I remember my first time. Unlike many hunters, I didn’t stalk her. In fact, she bumped into me. I was just strolling down the beach, collecting some bugs and BAM! There she was. Larger than life. I was a little scared, and I admit I tried to hide in a bush. She saw right through it. She chased me a bit since, well, I was hiding in a bush, but admittedly, she was also a predator. She wanted me, badly, and I kind of wanted her. We moved from the beach to the forest and even went on a bit of a mountain hike where I was finally able to mount her. I gave a few quick stabs before pulling out my big sword, deeply penetrating her and finally cutting off her tail. Tail cutting is kind of what I’m into…

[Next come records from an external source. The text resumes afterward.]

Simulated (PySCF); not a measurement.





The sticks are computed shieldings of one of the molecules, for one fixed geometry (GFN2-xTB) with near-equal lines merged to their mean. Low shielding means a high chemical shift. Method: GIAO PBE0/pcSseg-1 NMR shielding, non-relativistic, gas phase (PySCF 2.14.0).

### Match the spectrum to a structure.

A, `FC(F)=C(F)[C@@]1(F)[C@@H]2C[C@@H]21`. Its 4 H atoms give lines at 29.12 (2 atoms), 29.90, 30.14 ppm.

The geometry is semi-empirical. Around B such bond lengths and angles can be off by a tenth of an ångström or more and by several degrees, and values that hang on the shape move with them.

…eh? I’m talking about my experience in Monster Hunter World, of course. Although, come to think of it, some of the monsters are kind of sexy if you really think about it. You do want to think about it? Well, considering the season, I guess I can we can try a top ten of the sexiest monsters of Monster Hunter World. I’ve already consulted with one of our sexperts and veteran hunters, Matt Daniel. We had some deep(ly uncomfortable) conversations about criteria and decided to rely on our… um, “gut” instinct. I’ll be going beyond looks and dip into monster personality plus kink factors. There won’t be any discrimination between newcomers or old veterans, and all genders are welcome here. Just, um, no rotting flesh, no matter how great your personality is. Sorry, Odogaron.
10. Paolumu
Paol isn’t really sexy in a traditional sense. He’s small, cute, and quite fuzzy. Kind of like a cuddly little teddy bear, in bat form. Some people may find fuzzy and cuddly sexy, so who am I to judge? However, Paol puffs himself up in a balloonish fashion, trying to look big but fooling no one. A lack of confidence certainly takes away sexy points.
9. Pukei-Pukei
Pukei has some great features. Those colors. That tongue. The unique tail shape. Plenty of feathers. Did I mention that kinky tail is inflatable? And hey, she comes with a great pet name! However, that tail shoots poison mist. And she’ll spit poison everywhere. Those can be fixed with some antidotes and a trip to a hotel (sorry housekeeping!), but even worse, she loses points for wandering eyes. Nothing is worse than realizing your lover has one eye on you and the other one, well, literally scanning the room for her next partner and/or victim.
8. Jyuratodus
Jyura is mostly smooth. He’s the thick, muscular swimmer type that likes to coil up, wait till you feel safe and calm, and lunge at you to get your heart racing. Since he’s already into exploring thick fluids, you know he’s kinky, but he’s particularly into mud play.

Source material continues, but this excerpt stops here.